Situated in the Royal College of Art School of Architecture and welcoming a student cohort from across multiple spatial design disciplines, Media Studies provides a rigorous and granular examination of historical and contemporary methodologies of media research and practice. Our goal is to increase critical engagement with media and we achieve this through lectures, tutorials, and workshops in which ideas are tested and implemented in new innovative projects and proposals. Further, Media Studies is specifically interested in non-representational forms of media, stepping aside from traditional architectural media such as scaled drawings, models, and renderings, and instead focusing on the research and creation of discrete media objects.

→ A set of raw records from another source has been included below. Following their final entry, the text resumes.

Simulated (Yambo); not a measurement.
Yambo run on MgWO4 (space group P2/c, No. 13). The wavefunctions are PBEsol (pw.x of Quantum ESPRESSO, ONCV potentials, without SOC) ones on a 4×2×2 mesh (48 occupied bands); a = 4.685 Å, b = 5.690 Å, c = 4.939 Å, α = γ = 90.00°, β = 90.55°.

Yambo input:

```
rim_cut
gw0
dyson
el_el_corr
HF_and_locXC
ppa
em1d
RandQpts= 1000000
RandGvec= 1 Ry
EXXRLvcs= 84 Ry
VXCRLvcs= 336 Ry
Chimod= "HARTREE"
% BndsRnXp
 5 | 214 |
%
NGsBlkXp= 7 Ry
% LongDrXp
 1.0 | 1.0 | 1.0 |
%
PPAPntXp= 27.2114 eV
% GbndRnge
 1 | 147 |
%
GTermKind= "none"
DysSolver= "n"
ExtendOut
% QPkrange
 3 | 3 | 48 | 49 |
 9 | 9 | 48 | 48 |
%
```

In other words, this unit is not interested in media that represents projective or speculative buildings or environments. Robin Evans famously stated that “architects don’t build buildings, they make drawings”1, an architect’s language is that of the drawing or the representation of a building or space, not the actual building or space. Today, we could expand this observation to include other contemporary representative media types such as digital environments, static and dynamic analogue and digital renderings, or video and moving image, but the idea remains the same. Similarly, the media produced by spatial practice students is explicitly representative of a projected city, building, interior, or condition. The media used to describe the project is not the building (or interior or city), it is a scaled representation, an abstracted approximation. The assembled representative media provides those with fluent in this language to interpret these abstractions and conflate the various drawings, models, or images into a mental approximation of the final construction. All of this is a complex, discipline-specific media process based firmly in representation.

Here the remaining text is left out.